SkP info: II, 212-13

old edition introduction edition manuscripts transcriptions concordance search files

4 — Arn Magndr 4II

edition interactive full text transcriptions old edition references concordance


Cite as: Diana Whaley (ed.) 2009, ‘Arnórr jarlaskáld Þórðarson, Magnússdrápa 4’ in Kari Ellen Gade (ed.), Poetry from the Kings’ Sagas 2: From c. 1035 to c. 1300. Skaldic Poetry of the Scandinavian Middle Ages 2. Turnhout: Brepols, pp. 212-13.

Flýði fylkir reiði
framr þjóðkonungs ramma;
stǫkk fyr auðvin okkrum
armsvells hati gellir.
Létat Nóregs njóta
nýtr þengill gram lengi;
hann rak Svein af sínum
sókndjarfr fǫðurarfi.

Framr fylkir flýði ramma reiði þjóðkonungs; {hati {armsvells}}, gellir, stǫkk fyr {auðvin okkrum}. Nýtr þengill létat gram njóta Nóregs lengi; sókndjarfr rak hann Svein af fǫðurarfi sínum.

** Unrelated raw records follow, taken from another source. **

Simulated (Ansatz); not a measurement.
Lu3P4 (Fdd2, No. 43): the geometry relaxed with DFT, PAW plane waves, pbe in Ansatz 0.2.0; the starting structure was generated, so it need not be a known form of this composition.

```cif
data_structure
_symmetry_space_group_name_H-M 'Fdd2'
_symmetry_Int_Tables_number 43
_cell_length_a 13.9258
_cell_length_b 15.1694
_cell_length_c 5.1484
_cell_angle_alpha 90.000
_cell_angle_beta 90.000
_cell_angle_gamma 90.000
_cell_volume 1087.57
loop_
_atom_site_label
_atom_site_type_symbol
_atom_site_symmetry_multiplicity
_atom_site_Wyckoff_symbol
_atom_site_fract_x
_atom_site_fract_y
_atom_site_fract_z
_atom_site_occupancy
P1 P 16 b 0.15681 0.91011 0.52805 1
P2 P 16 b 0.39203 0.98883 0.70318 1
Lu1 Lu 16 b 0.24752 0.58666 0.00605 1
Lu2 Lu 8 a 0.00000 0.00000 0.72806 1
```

The outstanding leader [Sveinn Álfífuson] fled the mighty fury of the nation’s king [Magnús]; {the hater {of arm-ice}} [SILVER > GENEROUS MAN], the howler, bolted from {our treasure-friend} [GENEROUS RULER = Magnús]. The worthy prince did not let the lord enjoy Norway for long; daring in attack, he drove Sveinn from his father’s legacy.

Mss: FskBˣ(53r), FskAˣ(204-205) (Fsk); Hr(4ra) (H-Hr); Flat(189va) (Flat)

Readings: [1] Flýði: ‘Fluðe’ FskAˣ, Fylldi Flat    [2] ‑konungs: konungr Hr, konung Flat    [3] fyr (‘fyrir’): frá Hr;    auðvin: ǫðrum Hr, oddvin Flat    [4] armsvells: so Hr, ‘armsnællz’ FskBˣ, ‘armsvælz’ FskAˣ, ‘arnsuelgr’ Flat;    hati: ‘hare’ FskAˣ;    gellir: hersir Flat    [5] Létat: ‘leitad’ Hr;    Nóregs: ‘nōr’ Hr, Nóreg Flat    [6] gram: gramr Hr    [7] hann: þat Hr;    Svein: so FskAˣ, Hr, sveinn FskBˣ, ‘S.’ Flat;    sínum: sínu Flat    [8] fǫður‑: so Hr, Flat, faðr FskBˣ, FskAˣ

Editions: Skj: Arnórr Þórðarson jarlaskáld, 3. Magnúsdrápa 4: AI, 339, BI, 311-12, Skald I, 158, NN §817; Fsk 1902-3, 194-5 (ch. 40), ÍF 29, 210 (ch. 47); Fms 6, 26 (Mgóð ch. 13), Fms 12, 127-8; Flat 1860-8, III, 264, Andersson and Gade 2000, 101-2, 466 (MH); Whaley 1998, 189-92.

Context: Fsk merely paraphrases the st., with minor elaboration. H-Hr cites it as evidence that King Sveinn Álfífuson fled from Norway as soon as Magnús entered the country, while Flat emphasises the Norwegians’ eagerness to throw off Dan. rule.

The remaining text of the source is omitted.